Question

How do you simplify the expression $\sin t - \sin t{\cos ^2}t$?

Answer 1

Hint: We will first take sin t common from the given expression, then we will obtain such an expression in which we could use the identity ${\sin ^2}\theta + {\cos ^2}\theta = 1$.

Complete step-by-step solution:
We are given that we are required to simplify the given expression $\sin t - \sin t{\cos ^2}t$.
Let us assume this expression to be $I = \sin t - \sin t{\cos ^2}t$.
Now, since we can take sin t common out of the given expression, we can write the above given expression as following:-
$ \Rightarrow I = \sin t\left( {1 - {{\cos }^2}t} \right)$ …………..(1)
Since, we know that we have an identity which is given by the following expression:-
$ \Rightarrow {\sin ^2}\theta + {\cos ^2}\theta = 1$ for any real number $\theta $.
Replacing $\theta $ by t in the above expression, we will then obtain the following expression:-
$ \Rightarrow {\sin ^2}t + {\cos ^2}t = 1$ for any real number t.
Taking the term with cosine of t from addition on the left hand side to the right hand side, we will then obtain the following equation:-
$ \Rightarrow {\sin ^2}t = 1 - {\cos ^2}t$ for any real number t.
Putting the above expression in equation number (1), we will then obtain the following equation with us:-
$ \Rightarrow I = \sin t\left( {{{\sin }^2}t} \right)$
Clubbing the like terms on the right hand side, we will then obtain the following expression with us:-
$ \Rightarrow I = {\sin ^3}t$

Thus, we have the required answer as $\sin t - \sin t{\cos ^2}t = {\sin ^3}t$.
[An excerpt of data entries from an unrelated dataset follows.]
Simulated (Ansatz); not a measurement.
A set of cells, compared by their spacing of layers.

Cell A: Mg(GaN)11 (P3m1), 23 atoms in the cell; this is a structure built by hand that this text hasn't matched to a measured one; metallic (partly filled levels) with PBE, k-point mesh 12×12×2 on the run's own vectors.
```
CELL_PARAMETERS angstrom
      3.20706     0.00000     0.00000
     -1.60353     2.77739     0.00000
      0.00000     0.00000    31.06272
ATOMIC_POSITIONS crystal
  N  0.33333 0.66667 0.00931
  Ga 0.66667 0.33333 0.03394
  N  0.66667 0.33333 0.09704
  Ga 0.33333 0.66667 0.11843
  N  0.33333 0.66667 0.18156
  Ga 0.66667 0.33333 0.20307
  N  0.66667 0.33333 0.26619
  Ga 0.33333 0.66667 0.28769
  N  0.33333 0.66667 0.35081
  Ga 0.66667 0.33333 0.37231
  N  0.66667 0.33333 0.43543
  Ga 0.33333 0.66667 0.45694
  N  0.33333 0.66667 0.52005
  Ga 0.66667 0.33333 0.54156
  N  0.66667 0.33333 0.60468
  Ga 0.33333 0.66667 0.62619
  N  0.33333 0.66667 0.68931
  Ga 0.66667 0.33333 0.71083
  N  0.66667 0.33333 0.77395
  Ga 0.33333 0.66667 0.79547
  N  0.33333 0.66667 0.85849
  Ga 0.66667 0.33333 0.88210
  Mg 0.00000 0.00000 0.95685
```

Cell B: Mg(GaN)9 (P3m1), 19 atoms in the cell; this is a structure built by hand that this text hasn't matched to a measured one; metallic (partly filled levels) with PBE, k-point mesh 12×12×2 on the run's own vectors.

Note: The students must note the identity which is given by the expression: ${\sin ^2}\theta + {\cos ^2}\theta = 1$ for any real number $\theta $. This can be proved as well.
Since, we know that the sine of any angle $\theta $ is given by the ratio of perpendicular and the hypotenuse. Therefore, $\sin \theta = \dfrac{P}{H}$ …………..(A)
We also know that the cosine of any angle $\theta $ is given by the ratio of base and the hypotenuse. Therefore, $\cos \theta = \dfrac{B}{H}$ …………..(B)
Squaring both the equations (A) and (B) and adding both of them to obtain the following expression:-
$ \Rightarrow {\sin ^2}\theta + {\cos ^2}\theta = {\left( {\dfrac{P}{H}} \right)^2} + {\left( {\dfrac{B}{H}} \right)^2}$
Simplifying it, we will then obtain:-
$ \Rightarrow {\sin ^2}\theta + {\cos ^2}\theta = \dfrac{{{P^2} + {B^2}}}{{{H^2}}}$
Since, we know that by using Pythagorean Theorem, we have: ${P^2} + {B^2} = {H^2}$. Putting this, we get:-
$ \Rightarrow {\sin ^2}\theta + {\cos ^2}\theta = \dfrac{{{P^2} + {B^2}}}{{{P^2} + {B^2}}} = 1$